New Delhi: The Election Commission’s abrupt transfer of West Bengal Additional Director General (CID) Rajiv Kumar Wednesday came as a result of Kumar allegedly arresting BJP spokesperson Tajinder Singh Bagga following violence at party president Amit Shah’s roadshow in Kolkata a day earlier.
Sources in the commission said that according to specific inputs the special police observer in the state sent to the EC, Kumar had arrested Bagga at about 2.30 am on 15 May “without any authority and without informing the commissioner of police”.
“Sh. Bagga is innocent in the case. He is being released immediately,” the report submitted by the special police observer reads. “It is requested that necessary action may be taken against him (Kumar).”
Kumar had allegedly raided Hotel Peerless, where Bagga was staying and sought to book him under several sections of the IPC including for rioting and arson, sources said.
Kumar was among two officers — principal secretary (home) Atri Bhattacharya being the other — the EC transferred out of the state Wednesday after its unprecedented move to end campaigning in nine West Bengal constituencies at 10 pm Thursday. Campaigning for the final phase was to end at 5 pm Friday.
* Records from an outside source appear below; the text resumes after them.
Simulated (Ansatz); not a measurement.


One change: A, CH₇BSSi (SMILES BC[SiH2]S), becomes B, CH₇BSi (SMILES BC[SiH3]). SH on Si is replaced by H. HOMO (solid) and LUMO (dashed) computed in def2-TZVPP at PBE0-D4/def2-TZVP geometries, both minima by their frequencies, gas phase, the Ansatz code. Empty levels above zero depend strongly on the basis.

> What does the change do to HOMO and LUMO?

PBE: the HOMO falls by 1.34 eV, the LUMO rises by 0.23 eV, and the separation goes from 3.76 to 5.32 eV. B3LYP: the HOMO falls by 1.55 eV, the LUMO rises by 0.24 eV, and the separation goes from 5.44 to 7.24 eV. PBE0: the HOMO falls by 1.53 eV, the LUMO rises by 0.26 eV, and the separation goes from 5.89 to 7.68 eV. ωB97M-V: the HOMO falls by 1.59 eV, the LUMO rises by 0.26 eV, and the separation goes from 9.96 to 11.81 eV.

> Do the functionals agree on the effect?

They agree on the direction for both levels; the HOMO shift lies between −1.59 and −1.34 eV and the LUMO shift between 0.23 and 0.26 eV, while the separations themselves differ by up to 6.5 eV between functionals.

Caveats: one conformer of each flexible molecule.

According to the letter sent by the EC to the West Bengal chief secretary, Kumar has been attached to the home ministry to which he is expected to report from Thursday.
While the EC order did not give any reasons behind his transfer, it, however, said the decision had been taken on the basis of specific inputs.
Caught in centre-state crossfire
This is not the first time that Kumar, a 1989-batch IPS officer, has been caught in the centre-state crossfire. In February, a CBI team arrived to search Kumar’s south Kolkata residence, when he was posted as the Kolkata Police Commissioner, in connection with the Saradha scam. In response, Chief Minister Mamata Banerjee launched a “Save Democracy” dharna to protest against the CBI’s attempt to question Kumar.
As for Bhattacharya, the EC said that he “interfered in the process of conducting the election by directing CEO, West Bengal” by means of a letter written to him.
In the letter, Bhattacharya had alleged that the central forces behaved roughly with voters, arguing that there are some “disturbing developments regarding the functioning of CAPF”, and urged the EC to sensitise the forces and ensure there is no violence during the final phase of voting in the state.
Bhattacharya, a 1989-batch IAS officer, was appointed state home secretary in 2017.
The EC’s decision comes in the wake of clashes and violence between the ruling Trinamool Congress and the BJP throughout the elections, which culminated in ugly brawls Tuesday when black flags were shown at Presidency University and Calcutta University during BJP chief Shah’s roadshow.